SBA to change small-business size system
The Small Business Administration is working on changes to the system that determines if businesses are small.
Currently, some types of businesses are evaluated based on the number of employees, while others are judged by their average annual revenue.
Gary Jackson, SBA's assistant administrator for size standards, said he is trying to simplify the determination. "No final decision has been made, but what we are moving toward is a system where all size standards would be based on number of employees," he said.
The existing system is widely considered to be unwieldy. Many diverse businesses are small businesses on some contracts but not on others. The new system won't completely solve that complication but is intended to make it simpler for companies and agencies to figure out if they qualify as a small business, Jackson said.
"Right now, we have 37 different size standards," Jackson said. "We would like to cut that down considerably."
The new system is almost ready for consideration by SBA officials, he said. Once the agency approves the plan, Office of Management and Budget officials will evaluate it. Then a proposed rule will appear in the Federal Register and the 60-day comment period will be open to the public. Jackson said he expects the rule to be published by the end of the year.
The Defense Department and other agencies have asked SBA to make the changes, he said. Federal contracting guidelines urge agencies and prime contractors to steer a certain amount of work to small businesses — the governmentwide goal is 23 percent. Agency officials have told SBA that it is often hard for them to identify appropriate businesses.
"Size standards have been criticized for quite a long time for being complicated and confusing," Jackson said. "We started looking at ways to simplify the standards. Fortunately, we had leadership inside SBA and outside SBA who were interested."
Businesses will still be evaluated based on their North American Industry Classification System code, he said.
Jackson said he is trying to make the transition to the new system as painless as possible. The head-count thresholds for businesses that already use employee numbers won't change. Jackson is trying to choose employee size standards that correspond to revenue numbers for companies that will have to switch measures.
Although some companies will move into or out of the small-business qualification as a result of the change, Jackson does not plan to instigate grace periods. "There wouldn't be any grandfather clause," he said. "Like any change, we would want comment on the impact" before the rule is enacted.
Without having specific rules to look at, the impact of the change is difficult to predict, said Shiv Krishnan, president and chief executive officer of Indus Corp. Service companies are most likely to lose small-business status because their businesses are more labor intensive, he said.
"I think it will be very good," Krishnan said. "Right now, there are a lot of size standards. Over the last 15 years when I've been dealing with small business issues, even the contractors don't know sometimes that there are different categories. This is a welcome change."
The rules should be clear about how employees should be counted, he said. "That can be a tricky thing in our business because there are part-time employees, there are contract employees, there are employees who come in and out on projects."

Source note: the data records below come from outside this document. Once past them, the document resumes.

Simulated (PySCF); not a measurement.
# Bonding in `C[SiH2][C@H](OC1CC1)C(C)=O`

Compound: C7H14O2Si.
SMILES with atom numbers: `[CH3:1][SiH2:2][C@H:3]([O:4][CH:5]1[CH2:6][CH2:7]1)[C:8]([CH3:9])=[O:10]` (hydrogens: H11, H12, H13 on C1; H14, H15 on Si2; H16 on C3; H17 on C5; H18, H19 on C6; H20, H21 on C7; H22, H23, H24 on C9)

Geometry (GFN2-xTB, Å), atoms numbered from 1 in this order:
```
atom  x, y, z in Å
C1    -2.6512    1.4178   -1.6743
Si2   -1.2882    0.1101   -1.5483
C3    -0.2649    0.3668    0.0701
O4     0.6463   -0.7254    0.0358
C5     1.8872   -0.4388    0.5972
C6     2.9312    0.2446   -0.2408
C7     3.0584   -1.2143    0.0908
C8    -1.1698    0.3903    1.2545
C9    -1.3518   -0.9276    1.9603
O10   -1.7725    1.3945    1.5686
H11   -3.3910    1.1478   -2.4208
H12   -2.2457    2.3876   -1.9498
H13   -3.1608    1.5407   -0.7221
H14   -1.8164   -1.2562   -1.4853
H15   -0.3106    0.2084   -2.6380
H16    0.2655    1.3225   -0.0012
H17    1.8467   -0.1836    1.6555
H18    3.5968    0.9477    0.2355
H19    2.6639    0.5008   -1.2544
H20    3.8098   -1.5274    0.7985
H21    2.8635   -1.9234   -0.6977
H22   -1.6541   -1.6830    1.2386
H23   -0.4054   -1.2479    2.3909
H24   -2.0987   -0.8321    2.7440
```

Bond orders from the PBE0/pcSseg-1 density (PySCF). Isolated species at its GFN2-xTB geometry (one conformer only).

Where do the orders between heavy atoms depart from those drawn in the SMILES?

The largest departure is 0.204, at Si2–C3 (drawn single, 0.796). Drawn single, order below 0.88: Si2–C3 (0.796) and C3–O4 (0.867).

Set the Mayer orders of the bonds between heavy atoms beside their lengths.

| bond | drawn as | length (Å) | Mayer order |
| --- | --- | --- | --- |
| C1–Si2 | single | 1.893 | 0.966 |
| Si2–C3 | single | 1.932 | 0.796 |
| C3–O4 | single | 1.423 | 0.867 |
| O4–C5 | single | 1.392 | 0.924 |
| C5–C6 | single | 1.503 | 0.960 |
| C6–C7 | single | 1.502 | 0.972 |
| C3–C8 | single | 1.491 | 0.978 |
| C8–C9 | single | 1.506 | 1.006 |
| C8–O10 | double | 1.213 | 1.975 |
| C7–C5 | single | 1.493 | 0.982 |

Indus, an information technology services firm, has recently outgrown the $21 million threshold for IT services but is still within the $25 million limit for Internet publishing, Krishnan said.
Some companies that have outgrown the dollar threshold could return to small-business status with the change, Krishnan said, but probably not for long. "We may get one more year during which we may be able to bid on certain types of contracts, but if you continue to grow, you'll grow out of those things," he said.
Larry Allen, executive vice president of the Coalition for Government Procurement, said the change is needed to modernize the SBA system.
"This is a system that hasn't been updated in quite some time," he said. "As the commercial marketplace has changed substantially, the SBA's system hasn't kept up. As a result, you've got a government-measuring system trying to measure something that doesn't exist in the same environment anymore."